Hugging Face's sentence-transformers library simplifies the process of generating dense vector representations (embeddings) for text, which are useful for semantic similarity, clustering, and search tasks. To start, install the library using pip install sentence-transformers
. Once installed, you can load a pre-trained model like all-MiniLM-L6-v2
(a popular lightweight option) with from sentence_transformers import SentenceTransformer; model = SentenceTransformer('model_name')
. This model converts input text into 384-dimensional vectors by default. For example, embeddings = model.encode(["Hello, world!", "How are you?"])
generates two vectors that numerically represent the input sentences.
The library handles most preprocessing automatically, including tokenization and padding. The encode()
method supports lists of strings or individual sentences, and you can adjust parameters like batch_size
for large datasets. For instance, model.encode(sentences, batch_size=32, convert_to_tensor=True)
processes 32 sentences at a time and returns PyTorch tensors instead of NumPy arrays. You can also normalize embeddings to unit vectors with normalize_embeddings=True
, which is useful for cosine similarity calculations. If you need to save or reload a model, use model.save('path/')
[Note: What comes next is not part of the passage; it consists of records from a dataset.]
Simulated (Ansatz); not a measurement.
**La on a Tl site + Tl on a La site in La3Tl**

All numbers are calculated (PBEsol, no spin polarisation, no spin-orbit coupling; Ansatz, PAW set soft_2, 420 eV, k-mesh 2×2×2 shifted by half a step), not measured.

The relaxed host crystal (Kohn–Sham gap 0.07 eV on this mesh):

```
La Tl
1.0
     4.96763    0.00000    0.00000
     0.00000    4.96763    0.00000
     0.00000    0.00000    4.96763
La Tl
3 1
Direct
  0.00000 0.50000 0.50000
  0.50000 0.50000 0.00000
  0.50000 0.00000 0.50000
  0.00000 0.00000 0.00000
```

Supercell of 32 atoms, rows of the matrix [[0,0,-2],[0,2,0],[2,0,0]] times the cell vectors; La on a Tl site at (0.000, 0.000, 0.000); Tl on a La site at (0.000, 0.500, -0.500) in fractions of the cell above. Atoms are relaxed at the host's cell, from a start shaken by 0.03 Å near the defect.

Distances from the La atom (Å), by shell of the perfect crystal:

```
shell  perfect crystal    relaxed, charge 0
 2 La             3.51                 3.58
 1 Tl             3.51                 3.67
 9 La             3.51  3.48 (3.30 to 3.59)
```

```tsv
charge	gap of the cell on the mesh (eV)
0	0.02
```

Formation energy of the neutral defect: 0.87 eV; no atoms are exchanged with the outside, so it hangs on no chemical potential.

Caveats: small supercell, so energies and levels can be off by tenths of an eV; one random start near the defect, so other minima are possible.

and SentenceTransformer('path/')
to retain custom configurations.
Practical applications include semantic search and text similarity. For example, to compare two sentences, compute their embeddings and measure cosine similarity using from sklearn.metrics.pairwise import cosine_similarity; similarity = cosine_similarity([emb1], [emb2])[0][0]
. For clustering, use algorithms like K-means on the embeddings (from sklearn.cluster import KMeans; kmeans.fit(embeddings)
). The library also supports multi-lingual models (e.g., paraphrase-multilingual-MiniLM-L12-v2
) and fine-tuning custom models with your data using model.fit(train_objectives)
. Pre-trained models are available on the Hugging Face Hub, allowing you to choose models optimized for specific tasks or languages.